Blogging on the run: New York Times and ICE

I’ll be blunt: I have no time to blog this week. Hell, forget this week: I have no time to be writing this. Nevertheless, I’m addicted and need a fix. So please forgive this post’s brevity and scattered-ness. Truly, it’s a miracle I’m here at all.

The NY TimesDining section has a fun article today: what is your recipe deal-breaker? Meaning, what is the one (two…or three) thing you read in a recipe and say, “Nope. Not making this.” The article quotes someone as saying that if a recipe calls for removing your watch and all rings, they won’t make the recipe. One of my favorites was “butterfly 12 4-inch fresh anchovies” – yeah, I wouldn’t make that either. Or “Yield: 18 servings.” The article discusses the practical “deal breakers” as well as the much less rational.

So what are your deal breakers? What will it take for you to completely write off a recipe? Here are a couple of mine:

- Anything that requires an oven hotter than 425 degrees. My tiny NYC kitchen has zero air circulation and I turn into a raving bitch around that amount of heat. In the summer, I don’t go over 375 degrees.

- Anything that requires cheesecloth. This is a completely irrational one. I never have it on hand and I’m never motivated enough to buy it. There are too many other awesome recipes out there that don’t require cheesecloth. Same goes with recipes that require twine.

- Homemade pizza crust. I’ve tried it before and have failed every time. Life’s too short, especially since I have naan now. I’ve chronicled all this here and here.

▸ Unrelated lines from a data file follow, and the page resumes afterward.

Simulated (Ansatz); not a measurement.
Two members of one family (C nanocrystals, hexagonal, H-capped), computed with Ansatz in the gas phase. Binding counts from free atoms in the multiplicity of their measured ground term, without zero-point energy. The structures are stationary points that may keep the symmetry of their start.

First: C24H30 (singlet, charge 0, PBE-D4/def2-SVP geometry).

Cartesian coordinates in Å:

- Anything requiring yeast. Too fussy. Too complicated. Too close to baking.

- Any recipe that takes multiple days. Not like, “this can be made 2 days in advance.” No, I’m talking those multiple step, week-long recipes. It’s not that I won’t ever try them…I will. But it’ll be when I retire 20 years from now.

And that just scratches the surface. Feel free to share your own deal breakers and anticipate the moment when I get around to blogging about my new favorite wine, Chinon, and my Sharpen Your Senses class at ICE last night*. ICE is quickly becoming my home-away-from-home and I’m loving it.

Eat, drink, and know what you will or won't do in the kitchen

* Don't know when children's books will make an appearance - I'm immersed in Sense and Sensibility right now.


Anonymous said...

I am working on establishing a list of reliable 30 minute dishes for nights with the preschooler, and I am feeling this post. I don't want to hear about anything that requires a waterbath, indirect heat, big amounts of oil for deep frying (such a nightmare to clean), or anything that involves a food processor unless I'm cooking for someone who really, really deserves it. I am all about the fast meal.

Anonymous said...

i'm embarrassed to admit, but a recipe that requires me to separate eggs is out of the question.

And springform pans.

Unknown said...

Anon, I am SO with you on the springform pans. I own one, actually, and it just sits and sits. But separating eggs? Really? There are so many recipes that call for that!

Amy, I agree on the deep fryer. Back when I lived in the suburbs (aka Land of Beautiful Kitchens) I had my own fryer and it was bliss. But no more. You've seen my kitchen - there is no way I'm doing that kind of messy, hot work in that tiny kitchen.

The chef in my How to Cook class actually mentioned this article in class today and the whole class let loose on what they would and wouldn't do in the kitchen. That's what I love about food and cooking - it's so personal, so emotional.